Background and summary of events
- The resident is an assured tenant in a 3 bedroom detached house. The landlord is a housing association. The landlord is aware the resident is disabled however, the records do not give any specific details of his vulnerabilities. The property includes an attached brick structure that the resident uses to store personal belongings, including a chest freezer. The landlord refers to this as an “outbuilding”. For the purposes of this report, we will also refer to the structure as such.
- On 11 October 2023 the landlord carried out an asbestos survey of the outbuilding ceiling, external downpipe and rain hopper. It is unclear what prompted this. It found that the risk was “very low” and that removal was not required.
- On 29 April 2024 the resident contacted the landlord to report that his downstairs lights in his property kept tripping. An electrician attended the next day, on 30 April 2024. For safety reasons he was unable to complete the repair. This was because he had to check the asbestos report before continuing any work to the outbuilding.
- On 1 May 2024 the resident wrote to the landlord to raise a formal complaint. He stated that:
- the landlord had “unnecessarily delayed” the electrical repair. This was because it had failed to indicate in its records that there was asbestos in his outbuilding.
- the delay of 16 hours between when the landlord identified an asbestos risk and contacting its asbestos team was “unacceptable”.
- he had been left without lights for 2 nights. The landlord should have offered to provide lamps “as a matter of urgency” until it fixed the lighting.
- in September 2023 the landlord had offered to look into providing him with a skip to declutter the outbuilding. He had chased this up “a few times” but had heard nothing back.
- due to the landlord’s failure to follow up on his skip enquiry, completion of emergency electrical work and detection of a roof leak was delayed.
- On 7 May 2024 the landlord acknowledged the complaint. The resident called the landlord to request a copy of the asbestos report on 14 May 2024. The landlord informed him on the same day that the skip would be delivered on 16 May 2024. On 15 May 2024, the landlord issued its stage 1 response, which said:
- its survey on 11 October 2023 detected asbestos but confirmed none would be removed if there was no damage. It therefore took no further action.
- a senior operative had attended to the electrical repair. He confirmed the outbuilding lights were affected by water ingress from the roof.
- he had agreed with the resident to disconnect the outbuilding light from the electrical circuit to enable the lights to be used in the rest of the property.
- it had also raised a repair for the leaking roof.
- it had escalated his skip enquiry to his housing officer who had made arrangements for one to be delivered.
- it had passed his safety concerns onto the relevant team.
- it wanted to apologise for the resident’s time and trouble, and the distress and inconvenience caused, and to offer £225 in recognition of this.

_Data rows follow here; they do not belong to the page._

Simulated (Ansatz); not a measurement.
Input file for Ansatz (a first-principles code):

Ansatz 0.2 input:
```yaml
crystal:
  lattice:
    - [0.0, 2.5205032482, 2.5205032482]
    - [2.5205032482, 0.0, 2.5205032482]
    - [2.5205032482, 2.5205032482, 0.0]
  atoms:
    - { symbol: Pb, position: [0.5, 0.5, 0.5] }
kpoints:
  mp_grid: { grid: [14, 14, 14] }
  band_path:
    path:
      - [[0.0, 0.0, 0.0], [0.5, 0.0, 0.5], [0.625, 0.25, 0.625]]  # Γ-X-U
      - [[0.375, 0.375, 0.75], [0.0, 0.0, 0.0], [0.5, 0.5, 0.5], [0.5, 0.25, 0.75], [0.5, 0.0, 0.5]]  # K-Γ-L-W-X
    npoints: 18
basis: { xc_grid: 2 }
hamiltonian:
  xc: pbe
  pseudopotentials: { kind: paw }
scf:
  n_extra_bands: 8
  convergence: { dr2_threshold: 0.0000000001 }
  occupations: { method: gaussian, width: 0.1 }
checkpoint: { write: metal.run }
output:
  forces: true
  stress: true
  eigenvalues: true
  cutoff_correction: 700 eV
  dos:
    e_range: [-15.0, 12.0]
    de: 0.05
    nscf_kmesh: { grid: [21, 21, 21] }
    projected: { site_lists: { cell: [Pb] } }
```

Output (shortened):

- The resident wrote to the landlord on 22 May 2024 to say that the electrical fault had resulted in his chest freezer losing power and “all the food spoiling”. He stated that it could cost him about £250 to replace the food and £400-£500 for a new freezer, but he was “willing to settle for £550”. The landlord carried out an asbestos survey of the rest of the property on 18 June 2024 and detected no asbestos containing materials (ACMs). It responded to the resident on 20 June 2024 to say that, as there was no evidence of damage caused to the freezer or food inside, it was unable to pay the compensation he had requested. It added that, if he was able to provide evidence, he should provide this and ask for his complaint to be escalated.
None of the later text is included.